Julius Harrison: Viola Sonata in C minor
Traditionally, composers had a rather difficult time to earn a living practicing their art. A good many of them had to take a day job to actually make a living. Gustav Mahler, for example, was primarily engaged as a conductor, and his tenure with the Vienna Court Opera — he even converted to Catholicism in order to be eligible for the position — was a period of repeated battles with performers, administrators and a hostile and anti-Semitic press. While his conducting engagements and interpretive expertise paid him a handsome salary that easily covered his material needs, he spiritually longed to express himself in his own music. This was only possible in his spare time, and during summer holidays he withdrew to small composing huts in the Austrian countryside to reconnect with the sources of his inspiration. Julius Allan Greenway Harrison (1885-1963) had a similar life experience. He was an admired conductor, working with Beecham at Covent Garden, with the Scottish Orchestra in Glasgow, and in the 1930s, with the Hastings Municipal Orchestra. But he only did so in order to earn a living. When encroaching deafness brought an end to his conducting career, he finally found the time to devote himself to composition.

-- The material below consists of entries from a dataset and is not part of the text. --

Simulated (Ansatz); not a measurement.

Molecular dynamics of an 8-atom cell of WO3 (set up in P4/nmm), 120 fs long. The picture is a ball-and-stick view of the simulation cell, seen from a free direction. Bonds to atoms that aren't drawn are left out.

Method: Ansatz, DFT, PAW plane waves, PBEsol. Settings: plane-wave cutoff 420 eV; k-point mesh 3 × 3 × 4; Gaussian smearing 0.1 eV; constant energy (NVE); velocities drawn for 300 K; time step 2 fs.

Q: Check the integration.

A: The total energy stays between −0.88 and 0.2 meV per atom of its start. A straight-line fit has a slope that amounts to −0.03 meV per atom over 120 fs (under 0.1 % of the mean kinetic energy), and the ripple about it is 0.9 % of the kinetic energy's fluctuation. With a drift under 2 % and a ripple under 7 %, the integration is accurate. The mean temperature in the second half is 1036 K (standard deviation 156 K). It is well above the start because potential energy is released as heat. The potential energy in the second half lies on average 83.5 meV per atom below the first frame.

Harrison hailed from Stourport in Worcestershire and quickly took piano, organ and violin lessons. Already at age 16, he was appointed organist and choirmaster at Areley Kings Church, and at age 17 he conducted the Worcester Music Society in a performance of his own Ballade for Strings. Harrison introduced himself to a wider audience with his 1908 cantata Cleopatra, a work that had garnered first prize at the Norwich Music Festival. Although some reviews recognized Harrison’s talent, the work was criticized for an “overelaborate orchestration” and described as “a series of pictures of unbridled passion devoid of all that ordinary people call beauty.” Once Harrison arrived in London, his conducting career began in earnest. Engaged at Covent Garden, he was assistant conductor to Arthur Nikisch, and later to Felix Weingartner in Paris. Appointments with the Beecham Opera Company, the Scottish Orchestra and the Bradford Permanent Orchestra quickly followed, and by 1922 Harrison was conductor for the British National Opera Company. The music of Richard Wagner became his specialty, and he was appointed director of opera and professor of composition at the Royal Academy of Music. He returned to conducting in 1930, and after a slew of appointments from around the country, he accepted a post with the BBC Northern Orchestra in Manchester. Slowly his hearing began to deteriorate, and in 1947 Harrison conducted his final concert at the Elgar Festival in Malvern. He retired in Harpenden in Hertfordshire, and devoted his final years to composition. Influenced by Brahms and Vaughan Williams, he wrote a series of substantial compositions, among them Bredon Hill (1942), the Viola Sonata (1945) a Mass in C (1947) and a Requiem, which took him the greater part of a decade to finish. Geoffrey Self, Harrison’s biographer, describes the Requiem as “conservative and contrapuntally complex, influenced by Bach and Verdi respectively, with a mastery of texture and a massive yet balanced structure.” Harrison also published some writings about music, foremost a 1939 book on Brahms and his Four Symphonies, and also contributed chapters on the Symphonies by Mendelssohn, Schumann, Brahms and Dvořák. Regrettably, much of Harrison’s oeuvre — a large number of vocal and choral as well as orchestral works, alongside compositions for chamber ensemble, piano and organ — remain unrecorded. Nevertheless, it is indeed gratifying to see what people can get done in their spare time!